3. When the squash is tender, spoon a spoonful of the pesto into each piping hot squash half and serve, passing the remaining pesto separately.
Friday, November 12, 2010
black bean soup with sweet potatoes
Since Meredith started understanding what Halloween was all about, we’ve done a little trick-or-treating in our neighborhood. Unfortunately for her, the houses in our neighborhood are relatively few and far between. Luckily, Meredith has never trick-or-treated in a more densely populated area, so she just takes it for granted that she has to walk quite a distance for her meager quota of candy. Not that we have ever visited very many houses—she usually poops out and gets cold after five or six stops.
But this year was different. First off, our neighborhood has really come together this year because now that we have kindergartners, we parents have been spending a lot of time together at the bus stop. So several of our families decided to go trick-or-treating together! A pack of our little hoodlums would be roaming the streets together, with a rearguard of parents (dads drinking beers, moms chatting. Second, Meredith has been walking to and from the bus stop every day (it’s only uphill one way, but still, it’s almost a mile), and her walking muscles are stronger than ever. So with other kids to draw her along, plus greater endurance, we went to many more houses than before.
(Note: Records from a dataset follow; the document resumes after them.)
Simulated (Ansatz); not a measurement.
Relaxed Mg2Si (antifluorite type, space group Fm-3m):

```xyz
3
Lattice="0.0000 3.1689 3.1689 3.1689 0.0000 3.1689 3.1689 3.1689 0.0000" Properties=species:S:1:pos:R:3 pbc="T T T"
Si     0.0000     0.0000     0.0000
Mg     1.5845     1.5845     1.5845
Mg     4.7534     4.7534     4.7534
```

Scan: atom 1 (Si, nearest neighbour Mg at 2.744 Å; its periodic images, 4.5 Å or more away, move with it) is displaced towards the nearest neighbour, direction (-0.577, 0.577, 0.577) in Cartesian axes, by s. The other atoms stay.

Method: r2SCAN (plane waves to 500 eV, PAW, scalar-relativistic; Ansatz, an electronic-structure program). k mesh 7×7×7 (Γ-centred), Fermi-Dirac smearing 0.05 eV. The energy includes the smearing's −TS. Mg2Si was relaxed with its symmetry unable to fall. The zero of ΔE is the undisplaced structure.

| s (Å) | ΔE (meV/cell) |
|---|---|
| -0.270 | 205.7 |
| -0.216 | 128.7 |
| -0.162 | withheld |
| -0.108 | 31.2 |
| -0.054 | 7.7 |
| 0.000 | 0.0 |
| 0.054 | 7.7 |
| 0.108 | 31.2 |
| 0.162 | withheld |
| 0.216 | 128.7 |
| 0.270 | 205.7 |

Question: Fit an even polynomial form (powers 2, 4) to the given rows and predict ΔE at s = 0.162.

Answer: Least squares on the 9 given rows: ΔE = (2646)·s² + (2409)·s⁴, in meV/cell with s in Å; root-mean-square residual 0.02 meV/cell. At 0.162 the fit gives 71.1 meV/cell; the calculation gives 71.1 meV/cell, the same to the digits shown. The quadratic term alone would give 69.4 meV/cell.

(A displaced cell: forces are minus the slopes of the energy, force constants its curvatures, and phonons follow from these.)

You might think that we collected quite a pile of Halloween candy, but it didn’t really work out that way. Despite visiting twenty houses or so (which seemed like a lot in the cold and icy road conditions), we caught a lot of folks off-guard. I don’t blame them—they kept saying “We’ve NEVER had any trick-or-treaters! I’m so sorry, I don’t have anything!” Sometimes they would give us something creative; Meredith collected a large and heavy bottle of juice and a homemade oatmeal cookie. But some just didn’t have anything to hand out. At every house that came up empty, I would explain to the homeowner “Well, you DO get to choose—a trick or a treat. We’ll come back later with the toilet paper.” They would look at me for a second, wondering whether I was serious… “Just kidding!” I would say. “But consider yourself warned for next year!” They promised to be ready for us next year!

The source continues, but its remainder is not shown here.